Sure, this could all end badly. We know that. We know it because that is all almost anyone in any public venue and anyone in politics and finance has been saying ad nauseam for months upon months. There is relentless, unremitting negativism about bad debts in Europe, and in the U.S., and about impending global recession that portends worse days ahead. We are told of the end of the European Union that is being brought on by Greek default and political ineptitude. That then is joined to Washington ineptitude, partisan fighting that will only intensify as Republicans seek to halt any new spending and Democrats seek to halt any new cuts, and both parties square off for the November elections to determine the Congress and the presidency. Throw in the faltering of the emerging world (China et al), and the euro bailout fund of $600 billion, even if it is levered up, look as flimsy as the New Orleans levees in 2005.
Then again, this is real liquidity, and a genuine multigovernment fund that can act as a backstop, purchase debt, and keep the situation from spinning further out of control. Governments anywhere rarely act before a crisis, and the way they respond during one only seems coherent in retrospect. Franklin Roosevelt’s response to the Depression was an exercise in constant, messy improvisation, as Michael Hiltzik brilliantly shows in his new book The New Deal. The carping and criticism are deafening, but shouldn’t there be a time-out to acknowledge that denial is over and crisis-solving is beginning?

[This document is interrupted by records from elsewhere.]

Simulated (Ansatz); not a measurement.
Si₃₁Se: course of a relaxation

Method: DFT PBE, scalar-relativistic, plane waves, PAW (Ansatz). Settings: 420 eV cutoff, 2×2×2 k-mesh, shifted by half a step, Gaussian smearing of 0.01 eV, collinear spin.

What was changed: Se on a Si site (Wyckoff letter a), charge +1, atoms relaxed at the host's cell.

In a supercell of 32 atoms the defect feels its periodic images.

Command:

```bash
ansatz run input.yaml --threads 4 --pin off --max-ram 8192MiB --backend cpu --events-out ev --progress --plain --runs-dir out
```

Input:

But it won’t work, says the chorus, and we don’t want to spend more, say German citiizens, French citizens, and the wealthier states of Northern Europe. And, say the Americans, who cares? We love Obama, hate him, love the Tea Party, loath them, and the Europeans are hapless and helpless, anyway. The European Union has formed in spite of popular opinion that resists it, and current resistance is not much different from past discomfort.
As for Americans, they need to care. What happens there will profoundly affect here, and already has contributed to trader-driven, short-term market swings that in the past two months have seen more value destroyed than created. And while Greece’s economy is not much bigger than that of Maryland, it doesn’t take a big pebble to start a financial avalanche in an interconnected system that is prone to panic.
All the more reason to laud—or at least not pile on—evidence of action. And to those who say that current plans simply ladle more debt on top of bad debt, that view misses the fact that governments are legitimately in the business of maintaining order, not in following Hayek or Milton Friedman or Adam Smith.
So what is the economically sound way to solve the issue of the Eurozone? No one knows. It is a new entity, a bold, risky experiment of monetary union with as yet insufficient political union to deal with huge differentials in governments and society. It would be as if the 50 American states shared the currency of the dollar with a Federal Reserve but no federal government in Washington capable of coming directly to the aid of any individual state. For all the wise and certain critics, there is no clear solution, because we are all just making this up as we go along.
Action in the face of that unknown is essential and inherently risky. This bailout fund is a step, not the last, and not the end of the story by any means. Merkel held her party and her coalition together to take needed, unpopular action, which is a tad more than we can say in the U.S. just now. The current European measures to stem and end their crisis aren’t enough. But they are making vital steps forward.